There has been much talk of 5G access technologies at Mobile World Congress this week, including the use of millimetre wave (MMW) in high spectrum bands, but one company warns that there are still major challenges to be overcome…
There has been much talk of 5G access technologies at Mobile World Congress this week, including the use of millimetre wave (MMW) in high spectrum bands, but one company warns that there are still major challenges to be overcome, particularly when it comes to devices.
"We have to be very cautious," Shayan Sanyal, chief marketing officer at wireless transmission technology company Bluwan, told Total Telecom on Wednesday.
Using 6 GHz-plus MMW spectrum for transmission works; many challenges have been overcome and the technology is fairly advanced, Sanyal explained. But there is still a lot of work to do on devices.
The need for advanced antenna processing inside the device requires a lot of power. "[That will] wipe your battery dry," Sanyal said.
"The science is here," but it remains to be seen if it is cost-effective and deployable, he said, particularly given that most industry players are predicting that 5G will come to market as early as 2020.
"Five years is a very aggressive timeframe," Sanyal said.
That said, "the right people" are working on the problem, he added, naming Samsung as a prime example. "They understand the ecosystem," he said.
And in the meantime, MMW is ready for use as a backhaul technology in dense network deployments.

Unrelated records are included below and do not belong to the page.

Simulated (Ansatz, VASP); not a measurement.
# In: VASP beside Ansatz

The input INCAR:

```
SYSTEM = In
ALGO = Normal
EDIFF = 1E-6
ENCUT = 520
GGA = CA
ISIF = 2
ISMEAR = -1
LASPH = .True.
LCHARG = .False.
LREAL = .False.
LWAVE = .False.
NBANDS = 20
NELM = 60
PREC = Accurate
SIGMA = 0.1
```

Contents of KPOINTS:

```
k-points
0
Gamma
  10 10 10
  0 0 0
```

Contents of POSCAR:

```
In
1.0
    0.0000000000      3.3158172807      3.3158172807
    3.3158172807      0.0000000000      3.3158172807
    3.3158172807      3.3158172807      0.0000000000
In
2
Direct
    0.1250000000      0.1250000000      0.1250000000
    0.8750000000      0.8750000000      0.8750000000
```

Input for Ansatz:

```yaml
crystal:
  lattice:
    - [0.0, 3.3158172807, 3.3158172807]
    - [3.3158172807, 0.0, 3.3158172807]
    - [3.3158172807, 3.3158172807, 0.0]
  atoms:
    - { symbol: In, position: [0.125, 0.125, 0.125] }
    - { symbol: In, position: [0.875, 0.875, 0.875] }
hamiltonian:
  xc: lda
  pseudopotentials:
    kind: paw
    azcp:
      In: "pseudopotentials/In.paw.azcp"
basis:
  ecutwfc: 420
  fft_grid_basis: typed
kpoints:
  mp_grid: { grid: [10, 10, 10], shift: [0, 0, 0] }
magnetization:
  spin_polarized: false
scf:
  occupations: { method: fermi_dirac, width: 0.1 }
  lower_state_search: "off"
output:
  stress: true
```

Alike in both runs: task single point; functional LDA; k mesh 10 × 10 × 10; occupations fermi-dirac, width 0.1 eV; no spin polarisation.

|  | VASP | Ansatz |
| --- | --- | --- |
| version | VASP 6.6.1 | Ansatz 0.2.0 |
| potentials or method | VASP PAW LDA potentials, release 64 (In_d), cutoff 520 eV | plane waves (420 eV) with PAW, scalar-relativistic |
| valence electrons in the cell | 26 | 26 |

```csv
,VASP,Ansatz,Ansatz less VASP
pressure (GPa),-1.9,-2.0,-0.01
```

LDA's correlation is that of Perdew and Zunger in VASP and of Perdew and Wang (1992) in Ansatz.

In Barcelona Bluwan unveiled the results of a study it commissioned from Real Wireless that shows that using high spectrum bands for backhaul will become increasingly important as the number of carrier WiFi hotspots grows.
According to Real Wireless, there will be 31.1 million carrier-grade WiFi hotspots, representing 81% of all access points available to operators. Point-to-multipoint MMW backhaul will be one way to carry the traffic generated by those access points.